As a scientist, I lived in a world of “How?” rather than “Why?”  We may have strong feelings for the reason something works the way it does – why sickness strikes one person and not another, or why Dartmouth accepted Mary and not Joe – but the answer will remain contentious. “Why?” is a moral, religious question, not a scientific one. The supreme copout – God works in mysterious ways – may be as good an answer to “Why?” as any other. Science seeks “How?”

By Tomwsulcer, via Wikimedia Commons

Perhaps as an underlying rational of science, “How?” can interfere with “When?” I’m referring to Swedish death cleaning. The idea of death cleaning is to rid oneself of possessions that no longer have a positive impact on our lives), and suggests starting already at advanced middle age (perhaps mid-60s), when still in good health with all one’s marbles. Death cleaning is equated to the “mental magic of cleaning and organizing your closet.” Paring down clutter – we call it downsizing – to allow focus on the more important things, to simplify life, to reduce stress and make it easier to think straight, and to lessen the burden on the family to clean up the mess we leave behind.

This makes sense and holds many truths. Friends recently have talked to me, with noticeable anxiety, about death cleaning themselves. I can’t fault the reasoning – our lives are cluttered, and we can’t avoid the reality of death. Why not face that stark fact? Why not death clean?

The first thought that comes to mind is that death cleaning conflates “When?” and “How?” Death cleaning gives a prescription for a controlled life, but avoids the more crucial question that rules our life: when will we die? We don’t know that at middle age, or even much after that. Will it be tomorrow, a year from now, ten years away, or even longer? My mother didn’t want to renovate her kitchen when she was near 80, but I insisted, “Do it, do it now!” And she did. She couldn’t do it when she’s dead. But she lived until 100. She loved her renovated kitchen for 20 years. Not bad, I’d say. It added to her life.

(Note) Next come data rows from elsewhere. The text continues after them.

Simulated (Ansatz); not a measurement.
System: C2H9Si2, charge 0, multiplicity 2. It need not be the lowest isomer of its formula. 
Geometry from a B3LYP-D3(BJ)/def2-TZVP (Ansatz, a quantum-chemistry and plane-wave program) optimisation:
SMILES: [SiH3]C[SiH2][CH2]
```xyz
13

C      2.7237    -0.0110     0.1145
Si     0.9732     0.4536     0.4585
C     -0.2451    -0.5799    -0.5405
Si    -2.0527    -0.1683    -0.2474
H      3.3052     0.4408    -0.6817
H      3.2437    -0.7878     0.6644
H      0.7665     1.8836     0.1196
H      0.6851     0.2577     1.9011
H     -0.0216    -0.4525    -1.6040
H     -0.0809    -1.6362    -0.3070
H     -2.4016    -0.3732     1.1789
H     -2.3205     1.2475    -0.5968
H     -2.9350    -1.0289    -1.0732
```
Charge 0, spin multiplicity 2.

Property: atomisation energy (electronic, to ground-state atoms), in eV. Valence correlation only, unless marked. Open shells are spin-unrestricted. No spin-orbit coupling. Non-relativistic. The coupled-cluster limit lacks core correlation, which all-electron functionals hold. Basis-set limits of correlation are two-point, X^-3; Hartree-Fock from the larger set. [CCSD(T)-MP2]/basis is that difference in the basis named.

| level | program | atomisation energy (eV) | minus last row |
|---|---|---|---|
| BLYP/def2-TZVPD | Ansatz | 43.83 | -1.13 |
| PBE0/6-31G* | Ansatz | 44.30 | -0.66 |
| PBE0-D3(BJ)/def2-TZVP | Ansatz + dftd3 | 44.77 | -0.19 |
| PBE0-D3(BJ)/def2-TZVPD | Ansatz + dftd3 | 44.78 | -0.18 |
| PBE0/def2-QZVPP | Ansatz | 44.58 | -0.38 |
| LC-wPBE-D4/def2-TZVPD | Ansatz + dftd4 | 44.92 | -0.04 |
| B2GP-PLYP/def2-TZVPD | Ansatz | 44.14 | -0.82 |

So this brings up what I called “pre-mature death” – a type of death, perhaps a practice death, before the final death, which I wrote about in last year’s blog “Choose Life.” One death is enough for me!

Does preparing for the end – wiping clean or at least thinning out the past – make getting there more pleasant or of greater value?

I’m 77 and still healthy (what luck!). Should I stop collecting Inuit art, which I love to do? The sculptures take up space, which means keeping a larger house, and large houses tend to accumulate what’s around.

And do possessions, mere objects, truly blur our focus on what counts, or what we’d rather do, or feel we should do? Perhaps they do at times, or for some of us. But I believe that those who know what really counts for them already do it, or will do it whether or not they downsize. Others may not know what counts most for them as they age, so would they really discover what it is with fewer possessions? Maybe the clutter gives them the security to know that they are still alive. And what “counts” anyway in the single life we have? For each it’s something different, I’d say. For some it’s work, for others rest, for others perhaps the status quo. Who knows, for some it may be their possessions that they worked so hard to get. Aren’t we partly our possessions? Don’t they reflect to some extent who we are?

I’m not blind to the benefits of Swedish death cleaning. I’m just aware that the puzzle in our life is when we’ll die, not how we might prepare to do so.

So as for me, I’ll still choose life for now, as I said in my previous blog, and do the best I can to control the clutter, rather than the other way around.